The Contents consists of:
Before the titles – a brief introduction
Moving Pictures
Trusting the Image
The Colour of Money
References and Further reading
Around the world in 80 films (I’ve seen four of them: La Dolce Vita from Italy, Wild Strawberries from Sweden, and Brief Encounter and The Third Man from the UK.

It took a while for Wood to get to what I wanted: some explanation of why film matters, what’s good about it, and why I should watch it. In ‘Moving Pictures’ there’s stuff about the invention of film, and yes, I did hunt out some of them on You Tube: Lumière’s La Sortie de l’usine Lumiere à Lyon (Leaving the Factory), and L’arroseur arose (The Waterer Watered) and then there’s stuff about film techniques and editing so I watched the *yawn* six-and-a-half minute introduction to Orson Welles’ Touch of Evil. I came across some new vocabulary: ‘montage’, ‘shot transition’, ‘shot-countershot’, and its opposite – ‘parallel editing’ a.k.a. ‘cross-cutting’. And there was this:
The moviegoer works less hard than the reader of books, in one sense, since so much is shown to her, pictured as complete. But she also works harder in another sense, since she has a whole surrounding world to create, and all the syntax is in her head rather than on the screen. (p.22)

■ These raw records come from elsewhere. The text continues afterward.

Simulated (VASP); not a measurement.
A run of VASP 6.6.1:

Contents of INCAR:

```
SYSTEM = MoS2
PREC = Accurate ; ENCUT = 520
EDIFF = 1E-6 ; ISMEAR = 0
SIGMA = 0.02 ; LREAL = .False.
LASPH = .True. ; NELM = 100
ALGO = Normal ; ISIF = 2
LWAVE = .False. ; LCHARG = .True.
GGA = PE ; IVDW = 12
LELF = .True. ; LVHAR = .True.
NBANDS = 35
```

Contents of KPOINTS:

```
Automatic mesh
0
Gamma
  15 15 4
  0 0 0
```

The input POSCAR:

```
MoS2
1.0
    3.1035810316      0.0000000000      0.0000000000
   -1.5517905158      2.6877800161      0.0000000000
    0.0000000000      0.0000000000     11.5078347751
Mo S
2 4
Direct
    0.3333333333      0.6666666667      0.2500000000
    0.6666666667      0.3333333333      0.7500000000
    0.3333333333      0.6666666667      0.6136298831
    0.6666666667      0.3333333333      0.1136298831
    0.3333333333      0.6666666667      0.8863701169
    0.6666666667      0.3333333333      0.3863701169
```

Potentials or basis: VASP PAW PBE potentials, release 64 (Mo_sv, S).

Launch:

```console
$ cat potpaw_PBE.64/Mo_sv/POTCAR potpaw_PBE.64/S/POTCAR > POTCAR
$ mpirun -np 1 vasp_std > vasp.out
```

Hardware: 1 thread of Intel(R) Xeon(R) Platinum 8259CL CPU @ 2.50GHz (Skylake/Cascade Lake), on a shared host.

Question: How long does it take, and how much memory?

(But none of this answered my question: is what the moviegoer gets out of it as worthwhile as what the reader gets? Does the viewer of The Grapes of Wrath become as sensitised to the issues raised by John Steinbeck’s book? And just exactly how does watching Terminator II (which I haven’t seen) or 42nd Street (which I have) count as anything other than ephemeral entertainment?)

To read the rest of my review please visit https://anzlitlovers.com/2017/10/28/film-a-very-short-introduction-by-michael-wo...
… (mehr)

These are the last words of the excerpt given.